Sunday, March 29, 2026

Brazilian Wine

It seems we have left behind the German migrant population of southern Brazil and located the Italian community. 

Layne located a winery she wanted to have lunch at just outside the city of Bento Conçalves (“con-sal-ves”) the main population center in the wine valley inland from Porto Alegre.
It’s steep hills and deep canyons and the roads test our brakes as hard as when we were in the Andes. The villages are basically agricultural centers so the poverty reminds me of the Italy of my youth, not desolate, but a feeling of not being in the forefront of social development.
It’s charmingly picturesque but in the Umbria I grew up  people died to the cities for opportunity and haven’t gone back to the fields. 
The countryside here is lush and green and every home has a vegetable patch or a field of corn  growing wherever the land is open enough to take it.
Bike paths for tourists and the well to do out taking there exercise. 



We drove up and down following Google’s blue line between Garibaldi and Bento Conçalves lost in a land of Italian, not Portuguese place names in villages clinging to hillsides: 
Clear or light mountain: 

Endless vines growing close to 2,000 feet above sea level. 
Capanna means shed in Italian. 

Borghetto means little village. 
Dom Candido arrived from the province of Trento in northern Italy in 1875 and he got busy growing his grapes.
The winery is located on Via Trento a street name to honor his roots and they take pride in the history of the place. 
Even though it no longer appears to be family owned. 
We’d never thought of Brazil as a wine producing country but I suppose there is no reason for it not to given an area in this vast country with a suitable climate and soil. So we had a fancy lunch for $20 apiece. 
This just shows up as an appetizer tray. Baked polenta in yellow, a potato meat ball of some sort in gray with cheese and salami. There, lunch is done. 
Hell no; up next soup:

All this served in a gussied up wine cellar. We got ourselves a bottle of Chardonnay as Friday  was baking hot outside. Rusty was under the a/c sleeping during this episode.
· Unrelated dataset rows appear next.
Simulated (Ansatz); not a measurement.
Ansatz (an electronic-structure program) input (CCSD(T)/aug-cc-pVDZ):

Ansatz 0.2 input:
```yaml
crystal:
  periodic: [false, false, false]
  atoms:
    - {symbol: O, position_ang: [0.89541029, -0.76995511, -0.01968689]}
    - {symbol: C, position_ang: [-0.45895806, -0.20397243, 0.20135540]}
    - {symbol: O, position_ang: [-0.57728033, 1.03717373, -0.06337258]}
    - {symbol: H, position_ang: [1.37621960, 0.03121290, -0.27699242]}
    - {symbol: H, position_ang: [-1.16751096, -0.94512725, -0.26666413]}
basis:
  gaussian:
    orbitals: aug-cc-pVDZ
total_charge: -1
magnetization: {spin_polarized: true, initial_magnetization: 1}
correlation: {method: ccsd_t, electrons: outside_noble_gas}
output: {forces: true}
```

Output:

We took a booth like this below:

After the soup we got our main course  you had a choice between risotto (Layne) or pasta (with mushrooms- me) and a meat, lamb for Layne and picanha Brazil’s national cut of beef for me.
Lamb above and beef below with side plates of mashed potatoes and salad. We had plenty of left overs from all this. 
And then the “sobremesa” Portuguese for dessert. Ice cream and wine sauce for Layne:
Sago in a tart berry sauce with custard for me:
It was a luscious meal far removed from van life and camping for a couple of hours. 
I think the fact that our van really is our home and comfortable combined with our ability to indulge occasionally makes this less of a vacation or a journey and more of a life  lived. And yes the wines are as you would expect, some we like and some we didn’t but they are as wide ranging and sophisticated as any anywhere. And I’m no expert but I liked a couple very much. 
Layne asks everyone for a photo and she usually gets them. 

We don’t have to cram experiences into a set number of days or fear missing out. After lunch we tasted some wines, bought a bottle…
And took a nap under our air conditioning. And Rusty got his walk of course.



We have to park in the sun to charge our batteries as we can’t use shore power at the moment. 
We drove back to Garibaldi foregoing the charms of the big city of Bento Conçalves, population of 120,000 founded in 1875. 
The history of this area is as mad as you probably have come to expect, and if I tell you there was a Ragamuffin War here in 1835 I trust you will believe me. Bento Conçalves led a rebellion by that name against the empire of Brazil and proclaimed a republic in Porto Alegre.
The problem as usual was taxes imposed by the central government, in this case of salt and on exports. The region exported salt beef and the taxes meant Argentine and Uruguayan exports could undercut their prices. So they formed a breakaway republic, as you do in this circumstances (consider Philadelphia in 1776).  

The Italian trouble maker and future liberator Giuseppe Garibaldi was wandering South America at the time and he got involved helping to declare independence, hence the name of the town where we spent the night.
Eventually things settle down and after the war with Paraguay Brazil created a new state in the far south and encouraged migration from Italy to populate it.
The best space we found to park in Garibaldi is an odd mixed use space organized by the motorists’ association of the town. I never knew such a thing existed. 
They have a fenced off area dedicated in part to truck parking, a strip to motorhomes, a playing field and open spaces for dog walking and picnics and wholesome stuff like that. We have electric outlets, drinking water and toilet dump stations all for $10 a night. 
It’s difficult to grasp sometimes how easy van life can be in South America. And still no corruption or armed robberies. 
Rusty likes it here, especially when I give him a chest rub.  
Assis the gate guard age over to chat. Goes spent forty years in Brazil but he’s from Uruguay, literally growing up on the street at the border in another of these open cities. He missed being Brazilian by 50 feet but he’s ended up in garibaldi anyway, but he does obviously speak Spanish. 
He retired in 1999 and he likes to go home to see his family in Uruguay. He says it’s more expensive there but much more peaceful than Brazil. My curiosity is piqued. Give it ten days and I hope we’ll find out for ourselves.